The goal of this project was to practice visualization using real world data, under a tight time constraint.
I have chosen to study a 2019 dataset of around 19,000 women's shoes and their associated product information. The dataset is the public extract of one of the databases sold by Datafiniti, a database provider. The public extract was downloaded from Kaggle.
Each line of the dataset is a pair of shoes sold at a merchant website. It shows brand, description, price, merchant and more.
Although it is a big dataset, a lot of information appears to be missing or non-usable, which made for long data cleaning at the beginning of the project. We only kept 725 rows and 6 columns from an initial dataset of 19,045 rows and 47 columns.

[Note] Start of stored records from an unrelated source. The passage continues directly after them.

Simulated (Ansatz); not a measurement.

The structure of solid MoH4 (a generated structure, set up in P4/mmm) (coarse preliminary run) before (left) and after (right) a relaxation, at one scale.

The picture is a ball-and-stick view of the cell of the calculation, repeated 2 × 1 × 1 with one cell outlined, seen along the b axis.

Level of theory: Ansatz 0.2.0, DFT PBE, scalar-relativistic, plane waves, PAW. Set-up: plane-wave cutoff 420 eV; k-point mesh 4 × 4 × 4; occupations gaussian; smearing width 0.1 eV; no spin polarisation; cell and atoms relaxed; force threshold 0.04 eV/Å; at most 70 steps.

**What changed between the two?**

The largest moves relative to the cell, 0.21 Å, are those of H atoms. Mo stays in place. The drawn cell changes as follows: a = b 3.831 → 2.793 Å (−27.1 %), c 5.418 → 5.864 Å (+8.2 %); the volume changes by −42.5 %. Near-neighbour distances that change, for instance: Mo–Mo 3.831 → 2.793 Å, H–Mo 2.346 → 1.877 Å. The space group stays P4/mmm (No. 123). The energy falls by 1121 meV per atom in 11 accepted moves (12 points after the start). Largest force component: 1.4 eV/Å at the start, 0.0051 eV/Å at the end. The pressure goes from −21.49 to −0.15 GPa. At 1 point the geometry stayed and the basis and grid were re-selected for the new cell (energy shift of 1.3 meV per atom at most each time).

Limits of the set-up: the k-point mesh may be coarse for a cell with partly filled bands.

I have focused on studying the potential links between price and brand, and between price and color.
- The dataset used was uploaded at https://www.kaggle.com/datafiniti/womens-shoes-prices?select=7210_1.csv
- The codebook for the dataset can be found at https://developer.datafiniti.co/docs/product-data-schema
- A github repo was created specifically for this project, and can be found at https://github.com/HH2805/M2-mini-project-Dataviz-Helene The repo includes:
- a jupyter notebook named 'Shoes_Dataviz_preparation', which was used mainly to clean the dataset.
- The slides of a Tableau workbook which can also be found at: https://public.tableau.com/profile/h.l.ne.hill#!/
Please refer to the Tableau workbook.
It would have been useful to have a more complete dataset to study. I suspect that brand and color may not be the most important variables explaining price of shoes. The project timeframe did not allow to un-nest the info in the 'Shoe Features' column. It would be interesting to do so. I suspect we could find explicative variables there, such as style (pump, peep-toes, sandal etc.), heel height, material (leather or synthetic) to explain the price variable. It would be interesting to use the statsmodel library to see which of these variables explain the most the price of a shoe. Finally, there is another dataset by Datafiniti relating to men's shoes. It would be interesting to study the differences between the 2 datasets to see if there is a difference in price between women and men.